Warnings ignored – Toby Young of New Schools Network still pushes free school superiority despite ‘serious limitations’ of analysis

Janet Downs's picture

We’ve been here before.   Time and again this site has said there isn’t enough data to come to a firm conclusion about the performance of free schools as a group.

Claims about the superiority of free schools, regularly spewed out by the Department for Education and the New Schools Network (NSN), are misleading.  One example, a DfE press release in September, was even censured by the UK Statistics Authority.    

A report about free schools has been published by the Education Policy Institute (summarised in Schools Week ).  The report stressed:

 ‘There is insufficient data to reach robust conclusions on the effectiveness – good or bad – of free schools in terms of Ofsted outcomes and pupil attainment and progress.’
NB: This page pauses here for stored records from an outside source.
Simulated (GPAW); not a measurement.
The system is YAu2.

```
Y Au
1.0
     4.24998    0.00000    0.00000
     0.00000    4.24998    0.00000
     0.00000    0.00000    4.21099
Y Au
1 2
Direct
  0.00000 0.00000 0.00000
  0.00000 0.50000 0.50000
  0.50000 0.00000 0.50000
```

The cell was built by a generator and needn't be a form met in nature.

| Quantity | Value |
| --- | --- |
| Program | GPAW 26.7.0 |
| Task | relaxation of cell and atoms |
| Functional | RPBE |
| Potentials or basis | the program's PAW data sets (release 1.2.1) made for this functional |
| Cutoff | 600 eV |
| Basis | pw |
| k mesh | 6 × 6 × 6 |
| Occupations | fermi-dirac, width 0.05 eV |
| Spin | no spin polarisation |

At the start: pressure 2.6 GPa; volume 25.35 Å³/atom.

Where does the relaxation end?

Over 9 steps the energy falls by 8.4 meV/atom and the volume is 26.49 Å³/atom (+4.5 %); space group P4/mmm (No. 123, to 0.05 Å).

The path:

Nevertheless, the EPI report published analyses showing pupil attainment and progress in free schools.  This has been cherry-picked by Toby Young, NSN’s director, in a TES article:  

The report also highlights the success of free schools at key stage 1, where pupils are more likely to achieve the expected standard in reading, writing and mathematics than any other type of school.’

But he ignores the analysis of performance at the end of key stage 2 (KS2):

  • In 2016 and 2017 ‘the proportion of pupils that reached the expected standard in each of reading, writing and mathematics in free schools was relatively low.’
  • Free schools were the lowest performing school group in writing and mathematics … well behind converter academies and local authority schools.

It would be misleading, however, to use the two findings above to slate free schools.  The report gives further warnings about the primary free school data:

  • Only a tiny number of free schools had pupils taking end of KS2 tests
  • These are unlikely to be representative of all free schools
  • KS1 analysis didn’t control for level of development on entry
  • KS1 analysis didn’t consider whether teacher assessments were reliable

Young ignores these warnings and cited the KS1 analysis at face value.

Young’s article was in response to a TES piece arguing the report showed a need to ‘rethink’ the free school programme.     Young wrote:

A more accurate summary of the report would be to say it found free schools have had a positive impact in London and the South East, reducing social segregation and raising standards, particularly for the most disadvantaged.’

This, again, is misleading.  The EPI made it abundantly clear its analysis presented ‘a mixed picture’.  Analysing Ofsted judgements and performance in tests had ‘serious limitations’ regarding how far they could be used to measure how effective free schools as a group are.

The New Schools Network (and the DfE) should take note.

UPDATE 12.06 17 November 2017:  The New Schools Network has published its spin on the EPI report here.  Unsuprisingly, there's no mention of the warnings and 'serious limitations'.  

This is a companion piece to ‘20% of free schools are below Progress 8 floor standard’, ‘Free school headlines - stuffed full of selected stats Part 1’  and ‘Free school headlines – stuffed full of selected stats Part 2’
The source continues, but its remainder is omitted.